Zero-knowledge proof technology has come a long way. The ZK-centric scaling roadmap is looking increasingly competitive, and interoperability between L2s is expected to be solved soon. This addresses one of the longest-standing criticisms of Ethereum's rollup-centric approach — the fragmentation problem.

6. AI Agents May Need Ethereum

If AI agents eventually use crypto rails at scale — and there is a credible case that they will — Ethereum may be the strongest candidate for receiving that activity outside of centralized players. The argument rests on Ethereum's credible neutrality, security track record, and EVM network effects.

The agentic use case on Ethereum's L1 would likely be higher-value, lower-throughput activity — think credit, lending, and borrowing rather than micropayments. That maps well to Ethereum's current architecture. And if the agentic market grows to outpace how humans use crypto today, capturing even a fraction of it would be transformative.

7. Quantum Readiness

Bitcoin has historically been unable to move fast on the development side, and quantum computing is a real (if distant) concern — particularly around the Satoshi wallet. Wall Street understands this risk intuitively. Ethereum, by contrast, is expected to integrate lattice-based signatures or equivalent solutions. If quantum anxiety grows, some portion of Bitcoin's $1T+ market cap could rotate into ETH as a hedge.

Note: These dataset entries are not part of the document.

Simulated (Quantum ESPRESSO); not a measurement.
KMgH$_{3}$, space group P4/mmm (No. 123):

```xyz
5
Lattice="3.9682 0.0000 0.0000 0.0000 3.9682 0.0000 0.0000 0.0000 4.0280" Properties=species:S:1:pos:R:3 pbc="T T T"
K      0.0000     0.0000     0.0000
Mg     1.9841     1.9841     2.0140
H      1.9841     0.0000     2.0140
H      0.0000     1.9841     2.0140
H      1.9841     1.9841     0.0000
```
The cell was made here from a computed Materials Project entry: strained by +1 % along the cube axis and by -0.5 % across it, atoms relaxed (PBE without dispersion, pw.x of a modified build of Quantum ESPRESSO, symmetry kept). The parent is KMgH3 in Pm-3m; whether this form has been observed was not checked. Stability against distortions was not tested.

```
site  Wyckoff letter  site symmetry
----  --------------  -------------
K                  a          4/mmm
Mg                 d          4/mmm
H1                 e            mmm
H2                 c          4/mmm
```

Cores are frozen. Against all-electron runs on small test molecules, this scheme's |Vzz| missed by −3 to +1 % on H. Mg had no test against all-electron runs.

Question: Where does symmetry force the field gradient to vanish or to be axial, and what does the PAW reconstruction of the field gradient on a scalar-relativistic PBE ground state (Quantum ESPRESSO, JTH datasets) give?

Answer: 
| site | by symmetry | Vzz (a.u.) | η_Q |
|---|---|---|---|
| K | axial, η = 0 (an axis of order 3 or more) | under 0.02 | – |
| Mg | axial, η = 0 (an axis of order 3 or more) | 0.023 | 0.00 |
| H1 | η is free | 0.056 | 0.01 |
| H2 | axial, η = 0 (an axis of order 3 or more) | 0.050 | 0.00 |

8. The App-Chain Thesis Is Failing

Launching your own chain or rollup is "not really a thing anymore." Unichain's experience illustrated that going to an isolated L2 was net-negative. Activity is migrating back to mainnet. This consolidation trend benefits Ethereum's L1 directly.

9. The Largest Ecosystem by Far

Ethereum still has the largest ecosystem in crypto — and it is not close. Solana remains "way thinner" as an ecosystem. When institutional players — banks, asset managers — look into the space for the first time, they ask a simple question: where are the people, the liquidity, and the users? Ethereum has the decisive lead.

The Bear Case for Ethereum

The bull case is real, but so are the structural risks. Several of these are long-standing debates that were never fully resolved.

1. Leadership Is Not Inspiring

The Ethereum Foundation's leadership is a consistent source of concern. The hosts drew a pointed analogy to Disney: Bob Iger built Disney into a juggernaut, groomed Bob Chapek as his replacement, then came back when he did not like Chapek's direction.

Something similar played out with Ethereum. The Foundation brought in commercially oriented leaders like Tomasz, and the ecosystem started looking more business-focused. Then Vitalik appeared to reassert control — and the business people left. At this conference, the shift was palpable: "the business people have come and gone from Ethereum in the last 6 to 12 months."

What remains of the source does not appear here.